Where does one go after seizing all moral authority? There can be only one destination: the question, "Who am I?" or even "What am I?" And that question leads famously into an infinitely receding horizon. Saint Gregory of Nyssa pointed out that humans are the visible image of the invisible God. And because God is inscrutable, unknowable, and ineffable, so are we. Without a close tie of faith to God, Who alone knows the way and alone has stable being, we lose all our reference points and become utterly lost. And we remember what is etched above the gates of Hell: "Abandon Hope All Ye Who Enter Here." Embarking then on a journey with no compass points and no destination, we are left with one alternative: to wrestle within ourselves. The ancients called this ψυχομαχια (psychomachia), or the soul at war with itself (as our portrait of St. George and the dragon above depicts). Christians understand this in terms of spiritual warfare as evil appetites do battle with virtue. Rash statements are heard. Desperate remedies proposed. Inevitably, loved ones try to intervene. "You've changed!" they say only to face the trump card, "This was my real self along. You have your truth. I have my truth!" But the pain behind these brave words are as evident as the deformities that begin to appear both inside and outside of the one who struggles. They begin to seek fellowship with others who also wrestle, and a culture of anger, of perceived persecution, and of isolation begins to take root.
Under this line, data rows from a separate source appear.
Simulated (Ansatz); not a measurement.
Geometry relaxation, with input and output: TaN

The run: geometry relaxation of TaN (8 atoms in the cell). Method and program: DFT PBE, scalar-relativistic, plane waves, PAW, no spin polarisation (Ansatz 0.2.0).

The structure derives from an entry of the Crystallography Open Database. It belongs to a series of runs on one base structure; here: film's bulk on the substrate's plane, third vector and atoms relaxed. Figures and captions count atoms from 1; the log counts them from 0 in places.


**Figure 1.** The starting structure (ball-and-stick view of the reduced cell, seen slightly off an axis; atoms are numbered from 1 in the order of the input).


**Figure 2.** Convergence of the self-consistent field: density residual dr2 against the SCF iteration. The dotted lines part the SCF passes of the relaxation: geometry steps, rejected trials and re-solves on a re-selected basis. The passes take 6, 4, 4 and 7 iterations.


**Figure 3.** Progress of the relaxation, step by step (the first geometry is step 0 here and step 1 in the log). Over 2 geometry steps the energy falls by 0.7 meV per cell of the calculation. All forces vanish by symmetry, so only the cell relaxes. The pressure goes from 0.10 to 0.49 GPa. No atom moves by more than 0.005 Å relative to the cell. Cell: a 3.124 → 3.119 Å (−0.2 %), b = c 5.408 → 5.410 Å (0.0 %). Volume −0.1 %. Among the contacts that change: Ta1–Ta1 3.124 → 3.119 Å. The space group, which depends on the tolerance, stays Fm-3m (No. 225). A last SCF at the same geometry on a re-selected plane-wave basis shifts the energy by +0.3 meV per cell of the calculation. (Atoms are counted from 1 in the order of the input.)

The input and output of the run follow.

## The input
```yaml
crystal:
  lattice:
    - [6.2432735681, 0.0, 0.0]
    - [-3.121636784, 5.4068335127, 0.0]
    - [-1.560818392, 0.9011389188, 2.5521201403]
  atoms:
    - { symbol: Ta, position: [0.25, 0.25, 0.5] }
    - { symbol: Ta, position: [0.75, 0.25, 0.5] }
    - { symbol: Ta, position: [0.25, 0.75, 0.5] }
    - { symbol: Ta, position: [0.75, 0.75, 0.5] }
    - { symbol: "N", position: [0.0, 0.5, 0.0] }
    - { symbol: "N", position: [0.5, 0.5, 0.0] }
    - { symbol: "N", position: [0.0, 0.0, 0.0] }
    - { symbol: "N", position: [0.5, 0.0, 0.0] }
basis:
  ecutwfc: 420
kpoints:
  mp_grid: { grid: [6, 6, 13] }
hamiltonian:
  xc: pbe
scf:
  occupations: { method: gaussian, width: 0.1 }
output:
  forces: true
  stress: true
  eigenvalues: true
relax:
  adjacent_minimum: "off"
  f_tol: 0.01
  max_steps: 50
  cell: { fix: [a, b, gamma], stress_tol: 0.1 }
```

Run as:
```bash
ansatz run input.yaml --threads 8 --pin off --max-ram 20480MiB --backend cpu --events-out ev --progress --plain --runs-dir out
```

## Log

Meantime, the United States is tailor-made for this crisis of uncertainty and search for identity. Many years ago, I hosted a young woman from Belgium who studied at our local public university. She was an intelligent and extraordinarily sensitive girl, so at the conclusion of her year away from home, I wanted her insights. I asked her what she liked best and least about America. She told me that she loved America's great size and beauty and freshness. And then she said, with a little cajoling on my side, for she didn't want to offend anybody. "I do like the land of the free, but there is too much .... liberty." She was referring to our highly eroticized culture, and our rampantly immoral entertainments. And for one moment I saw our country through the tender, pure soul of a visiting girl. Yes, we are a country of individuals who want to be free to do anything. The Supreme Court had recently ruled that child pornography was legal so long as the images were modified so as not to depict actual persons. I looked in her eyes and asked myself, what could possibly be next in the land of free? I replied, "Yes. Our Founding Fathers knew that understanding that without God, and His Book of Life, the great American experiment of democracy would fail. As Benjamin Franklin wrote, "only a morally virtuous people are capable of freedom." And at the the Constitutional Convention in Philadelphia, he elaborated on the word virtue:

I have lived, Sir, a long time, and the longer I live, the more convincing proofs
I see of this truth, that God governs in the affairs of men. And if a sparrow cannot
fall to the ground without His notice, is it probable that an empire can rise without
his aid? We have been assured, Sir, in the Sacred Writings, that "except the Lord build
the House, they labor in vain that build it." I firmly believe this; and I also believe
that without His concurring aid we shall succeed in this political building no better,
than the Builders of Babel: We shall be divided by our partial local interests; our
projects will be confounded, and we ourselves shall become a reproach .... to future ages.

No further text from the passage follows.